The UAE’s weather in September is also characterised by a game of off on-shore and off-shore breezes. On-shore breezes, from the sea, bring humidity with them as a sort of ‘I was just passing and thought I’d drop in and say hi’ gift, peaking when the land’s surface is being heated during the day. It’s a little thing called convection sweaty.

To each their dew

There’s also something called the ‘dew point’ which comes into play and affects how we sweaty humans experience the humidity. So much so in fact, that experts now tend to agree it’s a more effective measure of what temperatures ‘feel like’ than relative humidity itself. It’s a pretty complicated concept, but the headline notes read – it’s the temperature at which a certain quantity of air can hold no more water, and thus invites the formation of water droplets. The lower the dew point, the more comfortable the experience, especially on hot days.

What dictates where the dew point falls? Humidity, and ambient temperature. It’s all connected.

Why is it often more humid in the evenings?

It’s that pesky dew point again. Hot air holds more moisture, so during the day, the warmer air is able to absorb more water. With nightfall, the cooling air can hold less moisture and so the temperature required for humidity to get to ‘itchy back levels’ also drops.

So in brief – it’s humid because of the changing pressure systems; the changing winds; dew point shinanigans; and moisture being blown onto land from the sea.

Why do we sweat so much in humid conditions?

When we’re warm, our bodies sweat as part of their inbuilt equilibrium mechanism. The energy exchange from the evaporation of that sweat is what cools us down.

When weather reports are telling us there are high levels of humidity in the air (like for example those figures of 90 per cent we occasionally look down the barrel of this time of year), it means that the air is saturated with moisture. This then leads to your sweat not being absorbed, and thus the body, your body, all of our bodies, remain uncooled.

When can we expect the humidity to die down?

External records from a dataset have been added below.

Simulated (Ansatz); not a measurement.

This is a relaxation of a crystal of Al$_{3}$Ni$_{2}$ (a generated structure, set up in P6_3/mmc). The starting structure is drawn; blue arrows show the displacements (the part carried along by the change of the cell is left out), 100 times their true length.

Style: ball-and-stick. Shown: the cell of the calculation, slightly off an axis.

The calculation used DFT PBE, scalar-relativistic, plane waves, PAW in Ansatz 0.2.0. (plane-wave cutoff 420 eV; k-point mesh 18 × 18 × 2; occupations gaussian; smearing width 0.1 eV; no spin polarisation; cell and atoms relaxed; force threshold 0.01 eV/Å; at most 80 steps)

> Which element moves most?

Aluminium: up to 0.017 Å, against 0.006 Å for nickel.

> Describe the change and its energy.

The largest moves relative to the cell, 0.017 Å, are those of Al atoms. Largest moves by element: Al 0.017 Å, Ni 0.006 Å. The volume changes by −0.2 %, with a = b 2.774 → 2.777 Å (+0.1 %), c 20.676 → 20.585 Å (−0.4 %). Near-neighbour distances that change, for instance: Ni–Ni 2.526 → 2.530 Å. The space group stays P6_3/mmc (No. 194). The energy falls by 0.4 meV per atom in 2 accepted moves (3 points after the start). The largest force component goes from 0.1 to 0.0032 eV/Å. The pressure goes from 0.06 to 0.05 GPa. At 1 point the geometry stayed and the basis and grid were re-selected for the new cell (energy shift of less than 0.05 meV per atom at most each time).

According to the upcoming five day forecast bulletin from the UAE’s National Centre of Meteorology, the humidity looks set to stay with us until at least Tuesday. As is often the case (see above), it’s the nights when you’ll really feel that dampness in the air.

We can also expect “light to moderate … winds, freshening at times”, and partly cloudy skies.

You know nothing Jebel Snow

Winter, is coming though. The lowest temp recorded today across the UAE was just 18.4º (in Al Ain naturally), that’s a big drop compared to even just a few days ago.

So there you have it. More fresh, less moist. Might just be time to start packing the beach bag.